Three Profound Books
Over the last 25 years there have been three books that have profoundly changed the way organizations operate, the way they engage people inside the organization and how they collaborate with the global community. Kenneth H. Blanchard and Spencer Johnson in The One Minute Manager (1981) discussed the traits and behaviors of successful managers, which include talking to your people, establishing challenging, but attainable expectations and rewarding individuals when they achieve those expectations. The aspect we tried to introduce to that thinking was diversity. It was, and still is, important to recognize that the people with whom managers speak will not always look like them, act like them or even come from the same cultural background. Managers not only need to communicate with their people, but they also must recognize the diversity of these individuals and appreciate how that diversity can influence the interaction and the individual’s success.

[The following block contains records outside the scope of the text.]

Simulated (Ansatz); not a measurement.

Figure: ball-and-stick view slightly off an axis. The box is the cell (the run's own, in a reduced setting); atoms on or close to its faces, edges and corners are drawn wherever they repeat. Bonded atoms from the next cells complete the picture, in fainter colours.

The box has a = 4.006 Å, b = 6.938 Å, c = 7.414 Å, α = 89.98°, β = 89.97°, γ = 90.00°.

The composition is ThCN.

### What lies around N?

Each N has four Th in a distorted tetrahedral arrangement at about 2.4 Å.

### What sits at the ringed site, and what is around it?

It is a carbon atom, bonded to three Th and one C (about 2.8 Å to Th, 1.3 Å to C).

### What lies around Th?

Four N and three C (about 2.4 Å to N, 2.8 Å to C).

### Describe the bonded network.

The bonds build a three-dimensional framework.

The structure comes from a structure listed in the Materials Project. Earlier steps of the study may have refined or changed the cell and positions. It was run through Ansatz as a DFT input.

Thomas J. Peters and Robert H. Waterman in In Search of Excellence (1982) redefined the characteristics of organizational excellence. Based on a study of some of America’s best-run companies, it established the basic principles that when implemented would almost guarantee a higher probability of success. The fundamental message I took from the book, though, was the concept of zero defects and achieving higher levels of performance. At the time quality and excellence, to American companies, meant “good, but with acceptable defects.” The book challenged that norm and insisted that excellence meant “zero defects,” even pointing to Japanese manufacturers who were achieving this goal as an example. The sea change caused by this book resulted in “zero defects” being the only measure of organizational quality and a new standard for operational performance excellence in organizations. They established a new operational performance bar for organizations.
A monumental shift in how we as humans will interact differently than we have in the past and how this will change the way we do business was predicted in 2006’s Wikinomics: How Mass Collaboration Changes Everything by Don Tapscott and Anthony D. Williams. Knowledge is no longer exclusively internal and organizations that do not tap the global knowledge existing outside their four walls will not survive in the 21st century, according to the authors. In this new era of innovation the concepts of open-sourcing, mass collaboration and co-creation are inseparable and can establish every business as a global business. In the past, the giants of industry could make it difficult and expensive for a start-up to establish itself, essentially blocking competition. However, the Internet has flattened the world and has become the key tool of globalization. It has so decreased the price of entry for businesses establishing themselves in the global marketplace that every organization must now operate as if competitors are being born every day.
The messages in The One Minute Manager and In Search of Excellence are as relevant today as they were 25 years ago while the projections in Wikinomics are as revolutionary and groundbreaking as any I have seen. If you are part of an organization that is ready to learn about the necessary mindsets, skill sets and competencies that will prepare you for the demands of business in the 21st Century, then I encourage you to pick up a copy each of these books.